6.1 Price Stability Mechanism
(a) Arbitrage Mechanism
Below 1 RMB: Users can exchange Coinhour for AIX (base token) worth 1 RMB on the DEX within the AIX ecosystem and sell AIX for profit, pushing up the Coinhour price.
Above 1 RMB: Users can exchange AIX worth 1 RMB for 1 Coinhour, used for ecosystem consumption (e.g., subscriptions, NFT purchases) or sold on DEX for profit (0.05 yuan), pulling down the Coinhour price.
Non-Cashout Restriction: Coinhour can only be exchanged for AIX or used for ecosystem consumption; smart contracts prohibit transfers to off-chain addresses (e.g., centralized exchanges).
(b) Impact of Automatic Minting
Fixed generation of 1 Coinhour per hour increases the supply of Coinhour in the system, potentially exerting downward pressure on the price.
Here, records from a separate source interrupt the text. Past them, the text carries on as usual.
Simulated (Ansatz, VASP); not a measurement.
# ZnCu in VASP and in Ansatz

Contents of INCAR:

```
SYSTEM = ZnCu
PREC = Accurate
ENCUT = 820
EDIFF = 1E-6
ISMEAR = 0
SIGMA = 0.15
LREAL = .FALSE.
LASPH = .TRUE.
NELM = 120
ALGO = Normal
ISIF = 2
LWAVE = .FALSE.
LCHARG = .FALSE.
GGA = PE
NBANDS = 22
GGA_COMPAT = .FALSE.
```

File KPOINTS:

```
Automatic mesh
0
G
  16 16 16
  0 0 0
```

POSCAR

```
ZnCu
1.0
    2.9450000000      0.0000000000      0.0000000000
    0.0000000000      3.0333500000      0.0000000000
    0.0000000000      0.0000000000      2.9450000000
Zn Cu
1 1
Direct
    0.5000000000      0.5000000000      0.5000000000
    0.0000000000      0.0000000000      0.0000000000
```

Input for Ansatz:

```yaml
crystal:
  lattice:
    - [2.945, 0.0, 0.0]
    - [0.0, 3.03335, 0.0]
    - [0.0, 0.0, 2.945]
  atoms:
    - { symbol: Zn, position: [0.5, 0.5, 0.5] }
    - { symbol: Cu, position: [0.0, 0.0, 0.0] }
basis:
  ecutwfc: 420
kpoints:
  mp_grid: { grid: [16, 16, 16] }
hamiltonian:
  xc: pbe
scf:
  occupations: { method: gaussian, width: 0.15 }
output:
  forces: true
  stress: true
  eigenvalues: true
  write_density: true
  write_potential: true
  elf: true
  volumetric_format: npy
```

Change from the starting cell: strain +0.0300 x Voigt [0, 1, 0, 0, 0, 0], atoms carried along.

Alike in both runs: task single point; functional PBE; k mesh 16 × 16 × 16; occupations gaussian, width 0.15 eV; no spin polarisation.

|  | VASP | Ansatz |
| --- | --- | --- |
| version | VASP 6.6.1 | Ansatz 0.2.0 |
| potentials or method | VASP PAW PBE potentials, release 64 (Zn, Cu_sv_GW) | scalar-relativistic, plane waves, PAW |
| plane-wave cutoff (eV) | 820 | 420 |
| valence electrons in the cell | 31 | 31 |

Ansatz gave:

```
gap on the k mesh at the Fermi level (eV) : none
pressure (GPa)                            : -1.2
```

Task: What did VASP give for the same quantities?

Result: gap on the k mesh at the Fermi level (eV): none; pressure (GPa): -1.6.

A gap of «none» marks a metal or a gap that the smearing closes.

The 50% burn mechanism reduces circulation through transfers, offsetting some supply pressure and supporting price stability.
(c) Reserve Mechanism
The liquidity pool (LP) for the AIX-Coinhour trading pair serves as the "actual reserve" for Coinhour, with AIX or other ecosystem tokens as the buy-side.
Maintain liquidity through LP mining rewards (e.g., 10% annualized), reducing the risk of insufficient buy-side.